The tariffs case, of course, has nothing to do with the nbC presidential eligibility issue, which your humble servant for over the past decade has pontificated upon here at The P&E.  Candidly, Mr. Katyal made a persuasive “tariff case” argument.

On the other hand, as addressed and discussed herehere and here, in 2015, Mr. Katyal (a Democrat) and one Paul Clement (a Republican and a former Solicitor General under President George W. Bush), published an article in the Harvard Law Review Journal entitled “On The Meaning Of Natural Born Citizen.

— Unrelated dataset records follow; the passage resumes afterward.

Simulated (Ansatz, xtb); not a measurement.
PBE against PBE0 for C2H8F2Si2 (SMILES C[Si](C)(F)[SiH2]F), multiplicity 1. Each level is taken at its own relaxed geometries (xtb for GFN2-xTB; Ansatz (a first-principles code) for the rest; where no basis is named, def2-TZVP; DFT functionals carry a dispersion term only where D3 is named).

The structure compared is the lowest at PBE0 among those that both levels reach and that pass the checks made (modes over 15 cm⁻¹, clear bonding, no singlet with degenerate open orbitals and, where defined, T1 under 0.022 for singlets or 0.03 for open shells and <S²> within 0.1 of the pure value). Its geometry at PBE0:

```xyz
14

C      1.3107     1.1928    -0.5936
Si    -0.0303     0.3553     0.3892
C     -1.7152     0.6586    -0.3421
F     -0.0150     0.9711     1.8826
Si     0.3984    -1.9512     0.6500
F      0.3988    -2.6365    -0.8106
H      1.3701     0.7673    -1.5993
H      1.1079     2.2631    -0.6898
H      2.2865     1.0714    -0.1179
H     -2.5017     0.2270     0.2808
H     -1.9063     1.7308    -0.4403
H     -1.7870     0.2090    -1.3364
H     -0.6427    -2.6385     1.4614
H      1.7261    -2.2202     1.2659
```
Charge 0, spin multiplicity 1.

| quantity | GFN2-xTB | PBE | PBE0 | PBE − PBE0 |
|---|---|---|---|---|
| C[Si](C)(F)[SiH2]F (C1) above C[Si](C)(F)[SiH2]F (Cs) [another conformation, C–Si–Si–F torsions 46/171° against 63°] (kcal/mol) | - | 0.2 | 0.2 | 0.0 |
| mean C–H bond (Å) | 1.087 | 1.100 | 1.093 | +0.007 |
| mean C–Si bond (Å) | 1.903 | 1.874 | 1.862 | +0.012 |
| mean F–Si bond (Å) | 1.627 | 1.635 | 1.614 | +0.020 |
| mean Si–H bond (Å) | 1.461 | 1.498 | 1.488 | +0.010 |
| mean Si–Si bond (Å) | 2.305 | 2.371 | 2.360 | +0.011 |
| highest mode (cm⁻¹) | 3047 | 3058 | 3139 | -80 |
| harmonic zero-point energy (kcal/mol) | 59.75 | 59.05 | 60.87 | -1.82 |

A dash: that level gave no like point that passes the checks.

Long story short, that article sought to buttress the argument that Senator Ted Cruz was an eligible nbC despite being born in Calgary, Alberta, Canada and to parents, only the mother of which was a U.S. citizen, his father being a Cuban citizen when he was born.  Their article espouses the theory that if one is merely a “citizen at birth” or “citizen by birth,” regardless of place of birth or U.S. citizenship of both parents, that status will suffice to make one an eligible nbC.  Stated otherwise, it is akin to saying “close enough for government work.”

Your humble servant has, of course, disagreed with that theory, posing the question (still unanswered): why would the Founders have selected a definition of an nbC that erected a lower, rather than a higher barrier against the potential for the insinuation of foreign influence into the presidency, as afforded by the definition found in § 212 of Book 1, Ch. 19 of Emer de Vattel’s The Law of Nations?  There is little if any serious disagreement over the fact that the “citizen at/by birth” definition promoted by Messrs. Clement and Katyal sets a lower impediment than does the higher de Vattel § 212 barrier requiring birth in the country where both parents are already its citizens.

But I digress.  The relevance of Mr. Katyal’s comments in the tariffs case lies in his specific argument that, in interpreting the words of the statute involved in that case, “… it comes down to common sense.”  (Emphasis added). (see oral argument transcript [24-1287_b07d.pdf] at 98).. Mr. Katyal then added (id.) that “…[i]t’s simply implausible that in enacting …[the tariffs statute at issue] Congress handed the President the power to overhaul the entire tariff system….” (Emphasis added). 

And Mr. Katyal’s comments about common sense did not go unnoticed by the Justices: see, e.g., Justice Kavanaugh’s remark (transcript at 165) that “Mr. Katyal referred to common sense several times.”

These same questions arise with regard to interpreting how the Founders would have gone about shielding the presidency in the Constitution from what Publius Hamilton warned about in Federalist 68: a foreign power’s elevation of a “creature of their own to the chief magistracy of the union.” (Emphasis added)  Hamilton was, of course, warning about the need to exclude – not merely impede or hinder – foreign influence from affecting the presidency.

These “Tariff case” assertions from Mr. Katyal evoke, naturally, the question: “does it comport with ‘common sense’ to claim that the Founders would have adopted into the Constitution the lower “citizen at/by birth” nbC definitional barrier to foreign influence when a known, higher barrier – § 212 existed?”  Rocket science this is not.  Far from comporting with “common sense,” the “citizen at/by birth” nbC definition defies common sense.  Moreover, it is entirely “implausible” to believe that the Founders would have consciously made that choice.

While Messrs. Clement and Katyal may subscribe to that view, it is highly unlikely –– not to mention profoundly implausible – that the Framers of the Constitution’s Eligibility Clause shared that view.  Perhaps one day the Supreme Court will resolve this conundrum.  Until then, the debate will continue.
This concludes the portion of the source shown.